NEW TESTAMENT CONTEXTUAL COMMENTARY
by Dr. Robert R. Seyda
PAUL’S LETTER TO THE GALATIAN CHURCHES
CHAPTER FIVE (Lesson L)
I like the way Charles Spurgeon (1834-1892) renders this verse: “God grant us grace to stay in grace! God grant us faith enough to live by faith, even to the end, as the freeborn children of God, for His name’s sake! Amen.” Spurgeon goes on to remind each believer that they are no longer following the legal mandates of the Law but living for God in the freedom of grace. So, do not subject yourselves, therefore, to religious legal principles. Do not live as if you were working for wages, and were earning your salvation. Do not submit yourselves to the rituals and commandments of mankind, which would rob you of your liberty in many ways. You have become a free child of God, never again wear the chains of a slave.
To this group, we can add George G. Findlay (1849-1919), author of the Expositor’s Bible and Professor of Biblical Languages at the training college for Methodist ministers at Headingly, Leeds, England. He is straight forward in assessing why verse one, here in chapter five, being separated from chapter four above, was ill-judged. This is Paul’s application of the allegory of Hagar and Sarah, the slave-woman and the free-woman. Findlay calls it a triumphant assertion of liberty, a ringing summons to its defense. Through chapter and verse numbering, it was separated from chapter four, making it run counter to the ancient divisions of the Epistle. Then we can add Presbyterian theologian of Yale Divinity School George Baker Stevens (1854-1906), who says without hesitation that this verse belongs to the last part of chapter four to understand its full meaning.
However, Don Garlington disagrees. For him, this first verse’s summons to freedom is, in its own right, the high watermark of the Epistle. On the other hand, Chinese Bible scholar Ronald Y. K. Fung takes the middle road and says that this independent verse – with no connective particle to mark its relation to what precedes or follows – serves as a “bridge verse” or “transition paragraph.”  It is, on the one hand, a summary of 4:21–31, if not also of chapters 3–4 as a whole, or even of 2:14–4:31 or 1:6–4:31,54 and serves as an introduction to the exhortations of chapter five. And the writers of the Christ-Centered Commentary say that this verse functions as a transition verse between what was said before and what is being said now.

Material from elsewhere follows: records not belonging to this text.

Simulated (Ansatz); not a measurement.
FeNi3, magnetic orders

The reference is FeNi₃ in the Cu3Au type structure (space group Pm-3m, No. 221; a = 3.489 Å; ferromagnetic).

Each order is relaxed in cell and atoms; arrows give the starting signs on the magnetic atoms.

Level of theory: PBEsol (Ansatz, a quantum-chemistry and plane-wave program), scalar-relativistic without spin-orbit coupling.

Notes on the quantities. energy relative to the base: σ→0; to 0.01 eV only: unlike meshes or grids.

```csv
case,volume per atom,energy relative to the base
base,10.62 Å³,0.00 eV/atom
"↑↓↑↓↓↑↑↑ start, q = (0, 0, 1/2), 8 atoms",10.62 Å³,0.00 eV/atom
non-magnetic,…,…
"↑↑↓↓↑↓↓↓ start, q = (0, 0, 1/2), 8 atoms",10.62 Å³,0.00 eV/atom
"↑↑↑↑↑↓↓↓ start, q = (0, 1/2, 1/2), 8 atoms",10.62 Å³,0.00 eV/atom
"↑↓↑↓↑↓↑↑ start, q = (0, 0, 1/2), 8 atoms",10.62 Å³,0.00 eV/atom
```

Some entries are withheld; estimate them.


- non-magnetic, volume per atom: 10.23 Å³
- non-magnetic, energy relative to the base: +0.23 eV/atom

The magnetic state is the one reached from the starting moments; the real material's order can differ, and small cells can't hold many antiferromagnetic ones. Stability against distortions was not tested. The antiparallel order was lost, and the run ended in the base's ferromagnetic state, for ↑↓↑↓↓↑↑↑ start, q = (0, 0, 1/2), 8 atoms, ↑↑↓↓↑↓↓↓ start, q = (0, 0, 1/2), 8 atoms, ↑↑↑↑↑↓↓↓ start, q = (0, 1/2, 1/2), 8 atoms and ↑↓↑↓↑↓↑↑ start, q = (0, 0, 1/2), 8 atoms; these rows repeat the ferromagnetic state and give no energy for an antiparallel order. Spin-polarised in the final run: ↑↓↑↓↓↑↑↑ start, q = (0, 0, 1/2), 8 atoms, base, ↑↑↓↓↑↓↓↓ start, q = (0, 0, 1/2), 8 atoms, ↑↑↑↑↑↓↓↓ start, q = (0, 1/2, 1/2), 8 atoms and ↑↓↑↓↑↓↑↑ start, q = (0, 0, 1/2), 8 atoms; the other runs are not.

The English transitive verb “enfranchise” means, to set free (as from slavery), to endow with the rights of a franchise: such as, to admit to the privileges of the owner, the freedom to choose. So, we can see in Edmunds’ thinking, the Anointed One set us free from the slavery of sin so that we can live in the freedom of choosing to follow Him as our Lord and praise Him as our Savior. And by saying that those who are now free should not become “enthralled” with their old way of living. The Greek verb enechō (“entangled” KJV) that Paul used means to become captivated with something. That’s why Edmunds chose “enthralled,” which means to be bewitched, fascinated, mesmerized, preoccupied, enraptured. It’s like being lured back into an addiction. This fits well with what Paul expressed to the Galatians in 1:6-7.
Edmunds suggests that this happens when a person does not feel that their Christian way of living is bringing them the same thrill and excitement they experienced in sin. Therefore, they start looking back at their old life and become desirous for their former lifestyle. That’s when their sinful tendencies start calling them to go back. Paul is trying to tell them there is a lot more for them up ahead if they just apply themselves to serving their Savior out of love and reverence. Don’t become discouraged because things don’t go the way you want them to go. Just being free should be enough to make a person happy.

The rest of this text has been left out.